Fuck the meritocracy! May they choke on their ass kissing barf!
Yes, I know I'm out of line and over the edge.
Joanna
Ira Glazer wrote:
> http://www.nytimes.com/2006/06/06/nyregion/06school.html?pagewanted=print
>
>
> June 6, 2006
>
> Parents of the Gifted Resist a Call to Share a School Building
>
> By Elissa Gootman
>
> There they were, parents and students from the New Explorations Into
> Science, Technology and Math school, banging drums and shaking maracas
> in front of Cipriani Wall Street to disrupt the black-tie benefit
> where Schools Chancellor JoelI.Klein was speaking.
>
> There they were again, hundreds representing NEST, as the school is
> known, passionately chanting "Save the NEST" in front of City Hall.

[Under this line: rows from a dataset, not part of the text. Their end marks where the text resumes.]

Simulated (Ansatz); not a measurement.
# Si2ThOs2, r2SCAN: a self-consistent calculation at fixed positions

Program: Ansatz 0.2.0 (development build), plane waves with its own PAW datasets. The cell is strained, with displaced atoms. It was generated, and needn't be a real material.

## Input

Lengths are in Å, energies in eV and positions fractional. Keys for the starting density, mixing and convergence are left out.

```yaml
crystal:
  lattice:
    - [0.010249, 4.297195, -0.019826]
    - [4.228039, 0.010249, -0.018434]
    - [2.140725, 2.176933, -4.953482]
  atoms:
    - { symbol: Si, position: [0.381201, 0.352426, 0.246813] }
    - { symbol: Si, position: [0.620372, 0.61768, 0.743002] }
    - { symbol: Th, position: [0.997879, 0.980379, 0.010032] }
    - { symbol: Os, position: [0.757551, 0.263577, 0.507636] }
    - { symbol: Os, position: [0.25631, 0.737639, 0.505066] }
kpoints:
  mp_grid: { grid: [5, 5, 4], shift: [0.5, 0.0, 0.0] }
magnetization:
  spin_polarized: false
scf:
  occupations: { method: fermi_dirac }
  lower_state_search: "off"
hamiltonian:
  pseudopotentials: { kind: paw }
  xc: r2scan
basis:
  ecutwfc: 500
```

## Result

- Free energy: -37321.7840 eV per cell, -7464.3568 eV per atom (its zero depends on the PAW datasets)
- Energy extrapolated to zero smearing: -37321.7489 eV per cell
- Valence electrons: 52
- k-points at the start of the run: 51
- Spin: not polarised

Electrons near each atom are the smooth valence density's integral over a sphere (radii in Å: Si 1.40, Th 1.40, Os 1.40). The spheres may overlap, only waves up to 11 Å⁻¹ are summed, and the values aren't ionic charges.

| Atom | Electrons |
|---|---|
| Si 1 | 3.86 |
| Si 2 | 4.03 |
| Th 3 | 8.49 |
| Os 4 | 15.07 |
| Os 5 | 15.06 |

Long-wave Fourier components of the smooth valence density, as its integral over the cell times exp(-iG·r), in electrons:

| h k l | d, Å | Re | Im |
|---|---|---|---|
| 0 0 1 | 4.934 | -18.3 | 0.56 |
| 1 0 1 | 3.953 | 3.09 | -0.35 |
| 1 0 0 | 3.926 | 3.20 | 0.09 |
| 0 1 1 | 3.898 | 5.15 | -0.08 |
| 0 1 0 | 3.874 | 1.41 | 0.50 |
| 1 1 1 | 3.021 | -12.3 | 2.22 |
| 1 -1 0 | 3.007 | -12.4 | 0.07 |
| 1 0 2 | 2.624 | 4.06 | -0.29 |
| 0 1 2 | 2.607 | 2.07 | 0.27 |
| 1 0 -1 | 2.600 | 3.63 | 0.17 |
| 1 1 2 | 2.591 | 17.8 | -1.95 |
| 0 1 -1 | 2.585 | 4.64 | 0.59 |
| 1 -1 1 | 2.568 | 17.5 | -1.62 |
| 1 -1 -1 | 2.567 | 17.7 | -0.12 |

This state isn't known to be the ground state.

> And there they were, hoisting "Don't Tread on Our School" signs on a
> wooded patch of East Hampton near the Ross School, a private school
> founded by Courtney Sale Ross, the wealthy widow of a former Time
> Warner chairman.
>
> In the two months since parents at NEST learned of the city's plans to
> place the Ross Global Academy, a new charter school also founded by
> Ms. Ross, in their building on the Lower East Side, they have filed a
> lawsuit, hired a publicist and printed buttons and postcards. The city
> has not budged.
>
> Now the battle over NEST, which has about 730 students, has become a
> tale about the intersection of class, race, parents, politicians and
> philanthropists in the New York City public schools. It pits the
> mostly middle-class parents who have nurtured NEST, a
> kindergarten-through-12th-grade school for gifted and talented
> children, against Ms. Ross, a multimillionaire with homes in the
> Hamptons and on the Upper East Side whose supporters say she is
> creating a school to help the poor.
>
> "They're trying to destroy our school," cried Arianna Gil, 12, a NEST
> seventh grader, at the Cipriani rally, as she handed out gift bags
> embossed in silver lettering with the NEST logo and filled with
> publicity materials. She warned of "complete chaos" if the Ross
> charter school moves in.
>
> NEST parents and staff say that there is no room in their building for
> the Ross school, and that its arrival would force them to increase
> class size and cut some foreign-language classes and cherished
> programs like single-sex classes for math and science. But the city's
> Department of Education says that there is room for nearly twice as
> many students as currently attend, that the sharing arrangement would
> last only two years and that many parents have lost sight of the fact
> that NEST is a public school.
>
> As the city has created dozens of new schools, many have been forced
> to cohabitate, despite opposition. Deputy Mayor Dennis M. Walcott said
> he respected the NEST parents' "voicing their issues" but added,
> "We're going to have to agree to disagree."
>
> Within the school system, NEST is an enclave. One recent morning, the
> walls were lined with photography projects and student-produced
> restaurant menus — in French. Kindergartners played in the courtyard,
> while inside, a high school English teacher in a blazer gave an
> impassioned lesson on how to write a formal essay. The PTA office
> buzzed with activity.
>
> According to city statistics, 52.6 percent of NEST students in the
> 2004-5 school year were white, compared with 15.1 percent in public
> school citywide. At NEST, 18.9 percent of students qualified for free
> lunch, compared with 57.4 percent citywide. The school admits students
> based on factors including test scores, interviews, classwork and
> observed play sessions.
>
> NEST's principal since before it opened in 2001, Celenia Chevere, has
> helped found several other notable public schools. NEST parents have
> donated or raised more than $600,000 to refurbish the building at 111
> Columbia Street, formerly home to a failing middle school.
>
> Trying to keep the Ross school out, parents have been aided not only
> by their children, but also by Sheldon Silver
> <http://topics.nytimes.com/top/reference/timestopics/people/s/sheldon_silver/index.html?inline=nyt-per>,
> the speaker of the State Assembly, who describes the school as a jewel
> of his district.
>
> As part of an assignment, students wrote letters to this reporter,
> warning of dirty hallways, overcrowded classes and a Ross takeover of
> the NEST cafeteria, with its round tables and purple neon sign.
>
> "I don't understand why she has to ruin one of the best schools in New
> York City," Alyse Hunt wrote of Ms. Ross, whose husband, Steven J.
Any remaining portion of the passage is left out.